Telus paints a gloomy financial picture as it feels the squeeze

  • Multiple companies in the industry are facing hard times due to the global financial crunch
  • Canadian telco Telus is feeling the pressure and lowering its outlook for 2023
  • It plans to reduce costs by cutting jobs and adopting AI in its enterprise services unit

Canadian operator Telus has lowered its 2023 outlook due to “unprecedented” macroeconomic pressures affecting its enterprise IT services business, Telus International, and has announced plans to reduce costs by slashing jobs and adopting generative AI (GenAI) to automate operations.

In a cautionary statement, the telco revealed revised financial guidance for the full year, noting that its consolidated operating revenue growth is now expected to be between 9.5% and 11.5%, down from its previous forecast of between 11% and 14%. Its adjusted earnings before interest, taxes, depreciation and amortisation (EBITDA) is now expected to grow by between 7% and 8%, down from an earlier target of between 9.5% and 11%.

The gloomier picture was driven by struggles at Telus International (TI), due to “more pronounced than anticipated demand challenges in the near-term from certain clients within the technology vertical,” the company noted in its statement.

“The severe, global pressures that TI has faced have been unprecedented, particularly within the technology vertical as clients aggressively address their cost structures, including successive employee downsizing activities,” explained Darren Entwistle, president and CEO of Telus.

So, what now?

The Telus chief said that the company is “judiciously focused” on optimising the cost structure at TI, which is widely known as a developer of digital customer experience platforms for enterprises across the world. Measures involve cutting jobs to address “lower service volumes” in the technology sector, and “pervasively deploying automation and GenAI-enabled solutions internally to drive down its cost to serve,” he added.

Despite this, Entwistle was bullish about TI’s operational execution and financials for the medium-term and long-term future. “Indeed, the opportunities remain strong for TI as it relates to digital transformation, GenAI adoption and the continuing, critical importance of differentiated digital customer experience solutions in the market that will fuel TI’s long-term growth and profitability,” he noted.

Fortunately for the operator, its mobile and fixed line services, which are part of its Telus Technology Solutions (TTech) operating unit, have been enjoying “continued robust customer growth”. In the second quarter of 2023, its mobile and fixed base grew by 293,000 customer net additions – up 46,000 year on year, marking Telus’s “strongest second quarter on record”, according to Entwistle.

Gains were driven by “strong demand” for its mobility and fixed services, and were backed by “our industry-best customer experience, and world-leading wireless and wireline broadband PureFibre networks,” he added.

The company also recorded its best second-quarter results since 2010 in terms of mobile phone net addition, with the addition of 110,000 customers in the period, up 17,000 from the same period in 2022.

Its full results for the period will be published on 4 August 2023.

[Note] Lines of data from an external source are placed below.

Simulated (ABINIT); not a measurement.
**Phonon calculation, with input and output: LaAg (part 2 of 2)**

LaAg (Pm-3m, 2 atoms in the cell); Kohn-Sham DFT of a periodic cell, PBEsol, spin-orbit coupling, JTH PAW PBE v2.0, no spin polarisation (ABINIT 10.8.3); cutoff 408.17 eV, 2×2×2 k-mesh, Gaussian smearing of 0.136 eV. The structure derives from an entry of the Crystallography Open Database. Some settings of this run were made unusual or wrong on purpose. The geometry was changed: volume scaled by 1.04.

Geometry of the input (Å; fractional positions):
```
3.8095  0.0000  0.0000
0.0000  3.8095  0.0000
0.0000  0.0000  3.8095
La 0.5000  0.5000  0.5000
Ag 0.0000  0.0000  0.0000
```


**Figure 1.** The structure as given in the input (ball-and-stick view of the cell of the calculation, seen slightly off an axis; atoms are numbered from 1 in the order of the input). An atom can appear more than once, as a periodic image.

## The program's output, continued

The updated financial landscape comes after the United Steelworkers Union (USW), a general trade union in North America, asked the Canadian government to “stop paying Telus to cut Canadian jobs”. In a letter addressing an announcement that Telus is to cut 4,000 jobs in its domestic market, the USW urged authorities to “stop handing millions of Canadian dollars to Telus through procurement contracts without any required benefit to the country or workers”.